The Quiet Power of Asking: The Art and Science of Connection and Opportunity
Seeking help doesn’t withdraw from your social capital; it builds it. These compound into dramatic shifts in relationships and career opportunities over time.
Success isn’t all about proving your ability to excel independently. The ability to ask can quietly shape your relationships, earning potential and career opportunities. It changes how people perceive you and invest in you.
Instead of always trying to do it all, let’s talk about the power of asking:
1. The Benjamin Franklin Effect
As I recently discovered through Ali Abdaal’s book, Feel Good Productivity, the Benjamin Franklin Effect is one of the most counterintuitive ideas in psychology. It’s that people often become more fond of you after doing you a favour.
We assume asking for help makes us seem annoying, needy or a burden, but as Franklin discovered, it can actually increase warmth and connection.
Franklin described having a political rival who disliked him. Instead of trying to flatter him, he asked to borrow a rare book from his library. His apparent foe was happy to oblige. Franklin returned it soon after with a thank-you note. He also noted that after this interaction, the rival appeared to be noticeably friendlier toward him.
Franklin later wrote:
“He that has once done you a kindness will be more ready to do you another.”
That observation later became known as the Benjamin Franklin Effect.
This can relate well to cognitive dissonance theory. We like our actions and beliefs to feel consistent. Since we usually help people we like, subconsciously your brain reasons that if you helped someone, you must like them. The act of helping creates more emotional investment.
In 1969, psychologists Jon Jecker and David Landy tested this experimentally.
Participants won money in a study. Afterwards:
Some participants were personally asked by the researcher to return the money as a favour.
Others were not.
The results showed that participants who did the favour rated the researcher more positively afterwards.
For more science on the power of asking, learn more about the photocopy experiment which I shared in my recent blog, 3 Everyday Words to Sound More Persuasive, Credible & Charismatic at Work.
Applying this professionally and to personal branding, consider that you don’t simply prove your value all the time; you can ask for help when you need it as well:
Ask for advice
Ask for mentorship
Ask for feedback
Ask questions
Ask for introductions
Ask for career progression tips
Ask for a testimonial
Ask for the opportunity
Don’t always assume that asking is about withdrawing social capital. Often the act of asking creates increased emotional investment. Sometimes the relationships begin because of the ask. People cannot respond to needs they never hear.
2. The Asking Gap
The act of asking is likely to advance your career and even your earning potential in the long run.
As I discussed in Part 1 and Part 4 of my High-value Career Habits series, research has found men are more likely to negotiate starting salaries than women, with some studies showing men negotiated up to four times more often. This can lead to higher starting salaries and larger long-term earnings over a career due to percentage-based raises and bonuses.
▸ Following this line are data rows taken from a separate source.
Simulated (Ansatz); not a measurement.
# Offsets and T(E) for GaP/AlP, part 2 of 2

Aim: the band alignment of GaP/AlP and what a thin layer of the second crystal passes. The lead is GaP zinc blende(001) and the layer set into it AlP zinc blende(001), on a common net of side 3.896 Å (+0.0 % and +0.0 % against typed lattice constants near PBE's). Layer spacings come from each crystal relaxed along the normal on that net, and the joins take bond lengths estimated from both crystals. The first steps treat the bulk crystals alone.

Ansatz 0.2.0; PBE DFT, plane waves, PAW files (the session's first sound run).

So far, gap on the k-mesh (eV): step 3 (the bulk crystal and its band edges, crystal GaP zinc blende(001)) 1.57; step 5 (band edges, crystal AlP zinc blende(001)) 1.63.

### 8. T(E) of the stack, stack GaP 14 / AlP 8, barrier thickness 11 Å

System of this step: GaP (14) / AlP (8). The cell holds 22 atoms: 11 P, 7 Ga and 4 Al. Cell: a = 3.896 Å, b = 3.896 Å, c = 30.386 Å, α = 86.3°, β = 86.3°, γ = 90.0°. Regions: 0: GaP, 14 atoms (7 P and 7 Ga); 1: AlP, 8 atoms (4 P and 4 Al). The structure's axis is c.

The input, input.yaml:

Women are often less likely to ask for promotions, raises or opportunities when expectations are unclear, partly because of greater concern about negative social judgement or appearing “difficult”.
It’s worth noting that studies have found that when women do negotiate assertively, they can face more social backlash than men, including being perceived as less likeable or overly aggressive. However, bear in mind that differences created early in a career can compound over time through:
Higher future raises
Larger bonuses
Stronger salary negotiation leverage
Increased retirement/super contributions
Faster career progression
Asking isn’t just related to salaries and career opportunities. Research also suggests women may ask fewer questions publicly in professional settings, which can reduce visibility, recognition and networking opportunities over time.
Whether you’re male or female, consider asking for the opportunity, the promotion, the raise - or at the very least, feedback for what is required to receive it.
3. The Help-seeking Advantage
High-performers ask more, not less. People who ask for help, advice, or input are often rated as more competent, not less.
Organisational psychologists such as Heidi Grant Halvorson and Adam Grant conducted multiple experiments where participants were placed in workplace simulation scenarios where:
One person asked for advice/help
Another did not
The ask was also framed differently as either strategic vs dependent vs “can you do this for me”.
Observers were then asked to rate the person asking.
They found that when help-seeking was framed as instrumental or goal-oriented, e.g. “Can you show me how to do this so I can improve it?”, people were rated as:
More motivated
More goal-driven
More competent overall
But when help-seeking sounded passive or dependency-based, ratings dropped. The key isn’t to ask for the sake of asking, but to ask strategically for growth.
Asking signals competence, not weaknesses. It shows that you understand your limits enough to engage in improvement and growth. In collaborative environments, rather than reducing respect, it increases it. Asking doesn’t signal a gap in capability - it signals high performance.
Ask, and you shall receive
Asking is not a weakness; it creates visibility, connection, and promotes high-performance behaviour.
It can build warmth and trust and increase perceived competence. Over time, it can significantly shape career outcomes.
Asking isn’t something you do after you’ve proven yourself. It’s often part of how you become someone who is seen, supported and progressed in the first place. Good things come to those who ask for them.